Bush, 62, planned to make his candidacy official during a Monday afternoon speech and rally at Miami Dade College, the nation's largest university.
He has failed to scare any potential rival from the race, except perhaps 2012 nominee Mitt Romney. He is unpopular among some of his party's most passionate voters and little known beyond his home state despite the Bush name.
"I thought Jeb would take up all the oxygen," said Ohio Gov. John Kasich. "He hasn't." Emboldened by Bush's slow rise, Kasich acknowledged this weekend that he is stepping up preparations for a possible campaign.
Bush is one of 11 major Republicans in the hunt for the nomination. Kasich and a few others are still deciding whether to join a field that could end up just shy of 20.
But few among them entered the race with such a high expectations of success as did Bush. Those expectations have seemed a burden at times.
Take, for example, the question of whether Bush will report raising $100 million for his campaign in the first six months of the year. Lost amid the "will he or won't he" is that Bush probably will have taken in far more than anyone else.
Romney said Saturday it would not surprise him to learn that Bush had scooped up twice that of all the other GOP candidates combined.
"By all appearances, he's raised a lot of money," Romney said, praising Bush's "experienced and capable team." ''At this stage, that's a very important thing to do."
Even if he does not reach the $100 million mark, Bush will have amassed more in six months than Romney and his allies at a super political action committee raised for the entire year before the 2012 election.
By contrast, a senior adviser to Wisconsin Gov. Scott Walker, considered along with Bush among the few top-tier 2016 contenders, expects he will raise roughly $25 million through the end of June. The adviser spoke on the condition of anonymity to share internal fundraising details.
Romney's former fundraising chief, Spencer Zwick, said despite Bush likely commanding lead in the fundraising race, it's not clear how much of an advantage he will hold over the field.
"You don't need $100 million to run a primary," Zwick said. He suggested that multiple candidates would have the resources "to go the distance," adding that "it doesn't feel like anybody owns the dominant position."

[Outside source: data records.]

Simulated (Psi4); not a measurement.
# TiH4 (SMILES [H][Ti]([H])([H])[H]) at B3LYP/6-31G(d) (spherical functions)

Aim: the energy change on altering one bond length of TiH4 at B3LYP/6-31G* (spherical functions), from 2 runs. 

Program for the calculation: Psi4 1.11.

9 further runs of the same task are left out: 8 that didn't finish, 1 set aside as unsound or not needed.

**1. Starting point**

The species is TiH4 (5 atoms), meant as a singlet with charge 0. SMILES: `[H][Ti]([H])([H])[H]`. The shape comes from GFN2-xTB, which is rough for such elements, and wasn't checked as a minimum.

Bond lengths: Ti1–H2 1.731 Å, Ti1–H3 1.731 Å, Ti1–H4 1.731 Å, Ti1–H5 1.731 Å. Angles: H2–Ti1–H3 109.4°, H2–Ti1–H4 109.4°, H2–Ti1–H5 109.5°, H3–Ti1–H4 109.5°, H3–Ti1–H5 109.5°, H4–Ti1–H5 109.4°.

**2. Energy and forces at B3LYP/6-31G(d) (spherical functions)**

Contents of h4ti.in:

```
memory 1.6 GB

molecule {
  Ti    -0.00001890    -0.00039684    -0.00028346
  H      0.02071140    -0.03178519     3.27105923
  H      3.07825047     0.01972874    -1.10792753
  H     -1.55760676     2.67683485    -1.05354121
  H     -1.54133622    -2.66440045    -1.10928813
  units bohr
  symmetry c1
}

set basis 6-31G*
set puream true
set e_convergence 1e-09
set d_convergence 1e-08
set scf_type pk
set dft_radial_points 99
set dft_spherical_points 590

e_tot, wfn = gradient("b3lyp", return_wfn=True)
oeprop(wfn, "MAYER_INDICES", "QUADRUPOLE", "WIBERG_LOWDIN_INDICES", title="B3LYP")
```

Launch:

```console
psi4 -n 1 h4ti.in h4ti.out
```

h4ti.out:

Bush took lots of questions this past week about a supposed shake-up at campaign headquarters, even though only one member of his senior team — who remains on Bush's staff — was affected. The attention exasperated Bush: "It's June, for crying out loud," he told reporters while in Berlin. "We've got a long way to go."
Still, Bush's first six months back in politics since leaving the governor's office in 2007 have been underwhelming at times.
His low-key speaking style often leaves something to be desired, particularly when compared with some opponents. He sometimes gets snippy during long campaign days. While detailed policy questions are often his strength, he struggled for several days last month to answer a predictable question about the war in Iraq that his brother, former President George W. Bush, waged.
"He would be an excellent president no doubt, but how far he can go in the process remains to be seen," said John Rakolta Jr., the CEO of a Michigan construction company and a leading Romney donor.
In his speech Monday, Bush planned to make the case that those involved in creating Washington's problems cannot fix them. The point is designed to jab the Republican senators — including political protégé in Florida, Marco Rubio — in the race.
Meanwhile, an allied super PAC fueled by Bush's fundraising haul is developing an advertising strategy that will promote Bush's record in Florida and attack his rivals.
Illinois-based businessman Todd Ricketts, a Walker supporter, said it's far too early to draw any conclusions about Bush or the rest of the field.
"Once there's a debate, we'll have a clearer picture of who appears to be ready," he said.